FIG. 6 is a block diagram that schematically illustrates a computing system, e.g., a data center or a High-Performance Computing (HPC) cluster, in accordance with an embodiment of the present disclosure.

DESCRIPTION OF EXAMPLE EMBODIMENTS

Overview of Example Embodiments

Modern data center and high-performance computing environments face significant challenges in managing heterogeneous computing infrastructures that incorporate specialized processing units such as data processing units (DPUs) alongside traditional host processors. Existing infrastructure management systems were primarily designed for homogeneous computing environments and lack the capability to effectively coordinate the lifecycles of different types of processing units. This creates operational complexity when deploying and managing infrastructure services across distributed computing environments, particularly when these services need to be offloaded to specialized hardware components.

The provisioning and lifecycle management of DPUs presents unique challenges that are not adequately addressed by current solutions. Traditional provisioning approaches do not account for the interdependencies between host computers and their associated DPUs, leading to potential synchronization issues and operational inefficiencies. When DPUs require updates, configuration changes, or maintenance operations, the impact on the host computer's workload and operational state is often not properly managed, resulting in service disruptions and suboptimal resource utilization.

Service function chaining in heterogeneous computing environments introduces additional complexity, as network traffic must be efficiently processed through sequences of network functions or services deployed across different types of processing hardware. Current service chaining implementations typically do not leverage hardware acceleration capabilities available in modern DPUs, resulting in performance bottlenecks and inefficient resource utilization. The lack of integrated orchestration between service deployment and hardware-accelerated packet processing further compounds these performance limitations.

Container orchestration platforms, while effective for managing distributed applications, do not provide adequate support for managing specialized hardware components and their associated services. The extension of orchestration capabilities to coordinate between host processors and DPUs requires sophisticated lifecycle management that current platforms do not offer. This gap becomes particularly problematic in large-scale deployments where hundreds or thousands of DPUs must be managed in coordination with their respective host systems.

Embodiments of the present disclosure address at least some of the above drawbacks by providing at least one management node that provisions software on processing cores of each data processing unit (DPU) in a system including a plurality of DPUs and synchronizes the lifecycle of each DPU with the lifecycle of a respective host computer during software provisioning.

In some embodiments, the system provides comprehensive DPU provisioning and lifecycle management through a two-tier container orchestration platform architecture comprising a host cluster and at least one DPU cluster, where the DPU cluster is managed by the host cluster. This hierarchical approach enables centralized management of both host and DPU resources while maintaining the flexibility to scale DPU clusters automatically as the number of DPUs grows. The management node can provision operating systems and services on DPU processing cores through multiple pathways, including via management paths through host operating systems in trusted environments or via out-of-band management paths through baseboard management controllers (BMCs) in zero-trust environments.

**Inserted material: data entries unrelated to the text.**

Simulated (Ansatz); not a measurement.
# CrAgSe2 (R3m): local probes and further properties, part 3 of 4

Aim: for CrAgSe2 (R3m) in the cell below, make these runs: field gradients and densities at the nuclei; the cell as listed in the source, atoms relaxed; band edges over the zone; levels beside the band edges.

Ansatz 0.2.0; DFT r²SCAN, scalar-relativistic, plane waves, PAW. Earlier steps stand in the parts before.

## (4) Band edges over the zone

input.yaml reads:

In some cases, the system implements sophisticated lifecycle synchronization by applying node effects to host computers during DPU provisioning operations. These node effects may include draining workloads from the host computer, preventing new workloads from running, creating events for application reaction, or executing user-provided scripts. This synchronization ensures that DPU maintenance and updates do not disrupt host operations and that both components remain in coordinated operational states throughout their lifecycles.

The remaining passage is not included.